Chopped Chicken Fajita Salad is everything yummy about fajitas…served as a gorgeous salad.
A crisp, fresh salad on a hot sunny day is my perfect idea of a summer meal.
Especially when it has a light, homemade dressing 🙂
So this dressing…I came up with it because I like sour cream and salsa on my traditional fajitas.
So combining the two made sense to me, and the packet of dry ranch seasoning because it made it more dressing-ish.
I opted to use light sour cream to cut a few calories.
A few seconds in the food processor and it’s ready!
How to make Chopped Chicken Fajita Salad
LOTS of fresh, colorful veggies go into this fajita salad.
A red, orange, and yellow bell pepper plus a red onion.
All diced into bite size pieces instead of traditional strips.
Put the peppers in a cast iron skillet over medium high heat.
Along with olive oil and a pound and a half of chicken.
I cut the chicken into bite size pieces as well.
Season with kosher salt and pepper and cook for about 5 minutes.
Then add garlic, a packet of fajita seasoning, and water.
If you have a different fajita seasoning, for sure use that.
I was feeling lazy and went with the easy packet 😉
Cook a few more minutes, the liquid will evaporate, and everything will be seasoned perfectly.
Very important to plan ahead and allow time for this mixture to cool.
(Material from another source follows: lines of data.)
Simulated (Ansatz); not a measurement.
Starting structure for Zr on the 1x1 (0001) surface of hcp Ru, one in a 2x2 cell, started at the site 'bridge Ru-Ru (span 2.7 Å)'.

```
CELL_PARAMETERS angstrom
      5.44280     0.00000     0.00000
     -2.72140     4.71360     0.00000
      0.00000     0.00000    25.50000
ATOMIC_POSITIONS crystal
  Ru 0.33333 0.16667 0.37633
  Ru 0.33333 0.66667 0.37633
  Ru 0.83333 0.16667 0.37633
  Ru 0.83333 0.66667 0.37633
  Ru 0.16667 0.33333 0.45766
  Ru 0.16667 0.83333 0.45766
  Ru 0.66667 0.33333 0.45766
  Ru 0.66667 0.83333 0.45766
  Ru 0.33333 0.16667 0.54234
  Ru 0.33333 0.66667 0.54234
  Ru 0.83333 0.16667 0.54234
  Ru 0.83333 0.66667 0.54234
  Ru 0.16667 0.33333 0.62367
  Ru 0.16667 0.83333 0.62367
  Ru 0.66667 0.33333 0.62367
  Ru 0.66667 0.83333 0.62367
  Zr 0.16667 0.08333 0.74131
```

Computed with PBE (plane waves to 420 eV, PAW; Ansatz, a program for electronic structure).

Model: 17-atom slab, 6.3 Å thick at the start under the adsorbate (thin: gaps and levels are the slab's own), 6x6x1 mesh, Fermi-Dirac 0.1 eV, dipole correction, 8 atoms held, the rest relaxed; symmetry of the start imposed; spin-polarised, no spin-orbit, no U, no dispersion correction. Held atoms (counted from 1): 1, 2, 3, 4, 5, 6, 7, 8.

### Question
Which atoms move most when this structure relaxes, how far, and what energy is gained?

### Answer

You could even stick it in the fridge if you want it to cool faster.
Once the chicken is cooled, time to make the salads!
I have a big family and knew we would eat every bit of this.
But, if you are meal prepping a few in containers, I recommend putting the chicken and veggies on the side so the lettuce stays crisp.
Serve Chicken Fajita Chopped Salad with the salsa ranch dressing and enjoy!
More recipes to try like Chopped Chicken Fajita Salad…
Chopped Chicken Fajita Salad
Chopped Chicken Fajita Salad is everything delicious about chicken fajitas, but served as a chopped salad with a fresh, easy homemade dressing
- 8 oz sour cream (or light sour cream)
- 8 oz salsa
- 1 packet dry ranch seasoning
- 2 Tbsps olive oil
- 1 1/2 pounds chicken breasts cut into bite size pieces
- 1 red bell pepper diced
- 1 yellow bell pepper diced
- 1 orange bell pepper diced
- 1 red onion diced
- kosher salt, pepper
- 1 packet fajita seasoning
- 1/4 cup water
- 4 cloves garlic minced
- 1 head iceberg lettuce chopped
- 1 cup chopped cilantro
- 1 cup shredded cheese of choice
- 1 cup crushed tortilla chips
Add the sour cream, salsa, and ranch seasoning packet to a food processor or blender. Blend until evenly mixed.
Set a large skillet over medium high heat and add the olive oil. Once the oil is hot add the chicken, bell peppers, onion, kosher salt, and pepper. Cook 5 to 6 minutes, stirring occasionally.
Add the fajita seasoning packet, water, and garlic. Cook 4 to 5 more minutes. Remove from heat and allow time to come to room temp.
Divide the lettuce between 6 plates or bowls, top each with the chicken fajita mixture, cilantro, cheese, and crushed tortilla chips. Serve with the salsa ranch dressing.
Note: If meal prepping these I recommend putting chicken and veggies on the side so lettuce stays crisp.